Louis Henri Sullivan was the first modernist and pioneered the design of the modern skyscraper. His buildings were forward thinking designed which were stripped down and then gracefully detailed. He had an innate ability to devise architectural ornamentation which he believed must be derived from nature.
INTERESTING FACTS
His Mother who was a pianist and painter came from Switzerland and his father who was a dancer and teacher of dance came from Ireland. Born in Boston he decided to be an architect at age 12 and to invent buildings. He started his architectural schooling at MIT and continued at the Ecole des Beaux-Arts in Paris.
He teamed up with Dankmar Adler who was did structural and engineering design.
Sullivan said “form ever follows function,” then
Mies van der Rohe said “form is function,” and then
Louis Kahn said From follows function” and
Frank Lloyd Wright said “form and function should be one.”
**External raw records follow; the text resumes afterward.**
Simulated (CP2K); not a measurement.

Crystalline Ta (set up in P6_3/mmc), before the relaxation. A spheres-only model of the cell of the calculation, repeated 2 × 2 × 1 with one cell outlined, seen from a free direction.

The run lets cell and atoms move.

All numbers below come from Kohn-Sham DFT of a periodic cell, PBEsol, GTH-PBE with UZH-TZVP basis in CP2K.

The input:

Louis Sullivan’s mentee was
Frank Lloyd Wright and Wright worked for Louis for in 1888 and 1893. Sullivan asked
Wright to design his own house, which is also a similar relationship between
Mies van der Rohe and Philip Johnson.
Wright was fired from the firm because he was designing homes on the side. Upon his departure he didn’t speak to Sullivan for 20 years.
DEPARTURE
April 14, 1924: Broke and living in a hotel room in Chicago he died in obscurity. His funeral was partially paid by
Frank Lloyd Wright.
Wright, his friend, had actually visited Sullivan three days prior where he was given a collection of ornamentation drawings.